State Consumer Disputes Redressal Commission
1. Gursharan Singh vs 1. Aegon Religare Life Insurance ... on 21 May, 2014
STATE CONSUMER DISPUTES REDRESSAL COMMISSION, U.T., CHANDIGARH First Appeal No. : 184 of 2014 Date of Institution : 19.05.2014 Date of Decision : 21/05/2014 1. Gursharan Singh S/o Harbhajan Singh; 2. Jatinder Singh s/o Sh. Gursharan Singh; Both residents of H.No.980, HIG, Sector 70, SAS Nagar, Mohali. Appellants/complainants V e r s u s 1. Aegon Religare Life Insurance Company Limited, Branch Office 2nd Floor, SCO No.2417-18, Sector 22-C, Chandigarh, through its Authorized Representative. 2. Authorized Representative, Aegon Religare Life Insurance Company Limited, Branch Office 2nd Floor, SCO No. 2417-18, Sector 22-C, Chandigarh. 3. Aegon Religare Life Insurance Company Limited, Nomura, B-Wing, First Floor, Unit No.102, Near D-Mart, Hiranandani Business Park, Hiranandani Garden, Powai, Mumbai, through its Managing Director. 4. Managing Director, Aegon Religare Life Insurance Company Limited, Nomura, B-Wing, First Floor, Unit No.102, Near D-Mart, Hiranandani Business Park, Hiranandani Garden, Powai, Mumbai. 5. Sh. Umesh Debey, Agent, Aegon Religare Life Insurance Company Limited, Branch Office 2nd Floor, SCO No. 2417-18, Sector 22-C, Chandigarh. 6. Endeavour Insurance Broking Pvt. Ltd., 205, Chokhani Square, P-4, Sector 18, Noida 201301, through its authorized representative. ....Respondents/Opposite Parties Appeal under Section 15 of the Consumer Protection Act, 1986. BEFORE: JUSTICE SHAM SUNDER (RETD.), PRESIDENT. MR. DEV RAJ, MEMBER.
MRS. PADMA PANDEY, MEMBER Argued by: Sh. Pushpinder Kaushal, Advocate for the appellants.
PER JUSTICE SHAM SUNDER (RETD.), PRESIDENT This appeal is directed against the order dated 24.03.2014, rendered by the District Consumer Disputes Redressal Forum-II, UT, Chandigarh (hereinafter to be called as the District Forum only) vide which, it dismissed the complaint, filed by the complainants (now appellants).

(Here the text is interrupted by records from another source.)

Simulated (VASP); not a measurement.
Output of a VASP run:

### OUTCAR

2. The facts, in brief, are that the complainants purchased three Policies, from the Opposite Parties, as under:-
SNo.
Policy No. Sum Assured Total Premium Policy Term
01.
120613548811 Rs.22,10,525/-
Rs.280000.00 17 Yrs
02. 120613546258 Rs.19,77,631/-
Rs.250500.00 17 Yrs
03. 120613541164 Rs.7,89,477/-
Rs.100000.00 17 Yrs
3. According to complainant No.1, he had arranged money from his own sources, as well as by borrowing the same, from his relatives. It was stated that the Opposite Parties never asked complainant No.2, either for his PAN No. or copy of the Income Tax Return (ITR). It was further stated that complainant No.1 had already provided his PAN card and showed his Income Tax Return, depicting the annual income to the tune of Rs.3,17,474/-, to the Opposite Parties. It was further stated that the proposal forms were filled in by the Agent (Opposite Party No.5) of Opposite Parties No.1 to 4. According to the complainants, they were informed by the Agent of Opposite Parties No.1 to 4, that they had to pay the premium only once and handsome returns were expected. It was further stated that income of the complainants, in the proposal forms was also shown wrongly.
4. It was further stated that, complainant No.1 had disclosed that his son i.e. complainant No.2 was working as a Security Guard, in Swift Securities Ltd., drawing a salary of Rs.6,000/- per month, but the Opposite Parties had mentioned, in the proposal form, against his name, that he was an Executive, in a Construction Company. It was further stated that fake ITRs had been prepared by the Opposite Parties, to procure the Policies of the complainants. It was further stated that monthly pension of complainant No.1 is Rs.1039/- per month, which had been mentioned as Rs.3.5 lacs per annum, in the application form by the aforesaid Agent. It was further stated that though complainant No. 2 earned Rs.6,000/- per month, yet, his income had been shown as Rs.2.5 lacs per annum, in the application form.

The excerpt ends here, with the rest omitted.